Maybe I’m barking up the wrong tree. Maybe if you had $15K handed to you today you’d go out and buy your kids the same playground. Why not? Its your money. Spending it on an indulgent luxury like that would be a very good (Republican) thing to do after all.
Mountain out of a molehill? Maybe. But I wonder if back in his “community organizer” days Obama would say the same thing about rich white Republicans who bought their children $15K playgrounds?
Think of it as economic stimulus. (And I believe that Obama has made a lot of money recently from royalties from his book, so he can afford it. Incidentally, did you complain about GWB’s trips to his made-for-TV ranch while he was President? The ranch he bought for the Presidency, spent a record number of days at ‘on vacation’, and sold as soon as he no longer needed to play cowboy?)
Not sure why you assume that Obama’s disbelievers are, ipso facto, Bush supporters. Putting my own views of Bush aside, I do not think historians will look back on his tenure as a period of hero worship by the right. I don’t even think historians will characterize the Reagan era as such. Reagan was perhaps admired, but never worshiped.

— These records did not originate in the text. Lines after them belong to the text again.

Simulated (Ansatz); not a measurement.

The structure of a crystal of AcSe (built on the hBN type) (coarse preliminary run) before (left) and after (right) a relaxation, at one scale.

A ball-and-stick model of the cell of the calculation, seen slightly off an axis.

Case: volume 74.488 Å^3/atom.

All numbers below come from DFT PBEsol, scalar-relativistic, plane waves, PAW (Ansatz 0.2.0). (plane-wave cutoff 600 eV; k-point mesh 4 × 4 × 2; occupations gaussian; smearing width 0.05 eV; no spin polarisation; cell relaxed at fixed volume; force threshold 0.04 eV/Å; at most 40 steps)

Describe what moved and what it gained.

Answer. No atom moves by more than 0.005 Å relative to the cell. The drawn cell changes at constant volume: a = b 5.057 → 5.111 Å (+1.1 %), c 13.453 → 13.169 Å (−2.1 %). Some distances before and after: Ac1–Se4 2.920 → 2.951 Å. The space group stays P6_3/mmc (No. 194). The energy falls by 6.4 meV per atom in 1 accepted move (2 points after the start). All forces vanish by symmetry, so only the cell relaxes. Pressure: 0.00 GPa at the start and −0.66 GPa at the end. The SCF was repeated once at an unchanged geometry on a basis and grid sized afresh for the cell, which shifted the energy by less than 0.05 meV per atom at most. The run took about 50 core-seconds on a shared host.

The Obama campaign and these early days of his presidency will absolutely be characterized as dark days in American democracy, where the people reverted to Old World medieval subjugation to an imaginary philosopher King, savior, or whatever you want to call him. I do not even think that Obama himself did much to cultivate his cult of personality, the media and non-thinking elites (finger point) did that for him. Compare his image to Gore, Kerry, or Clinton; you’re going to tell me the way half of the country feels about Obama is not an unhealthy mutation of worship? Why should it be simply excess jubilation at the fact the powerful federal government is now headed by someone (you hope) is better than the last guy? You still have a man in possession of more power over other men than any man should have. You better keep an eye on that man.
For example, last night let’s take Obama’s answer as to why he need days to say something about AIG, to paraphrase, he needed time to think. Many on the left are applauding that answer, saying Obama “slapped” the reporter. Odd, because those same on the left expected Bush to immediately react when told of 9/11 and mock him for sitting silent in front of school children he was visiting at the time. Michael Moore made a whole movie mocking a man for taking time to think. When Obama needs days to address a relatively simple issue of right or wrong, he’s still a God.
I don’t think many republicans ever excused Bush’s many frequent vacations. As far as his personal spending and wealth, I think if you do the research you will find that he and his wife contribute 10% of their income to charity, the Obamas 5%, and the Bidens 0.2%. In my morality, which is of course arbitrary on this point, a man who gives 10% of his income away to charity can do with the other 90% as he pleases. If he wants to play cowboy why not? This is America after all.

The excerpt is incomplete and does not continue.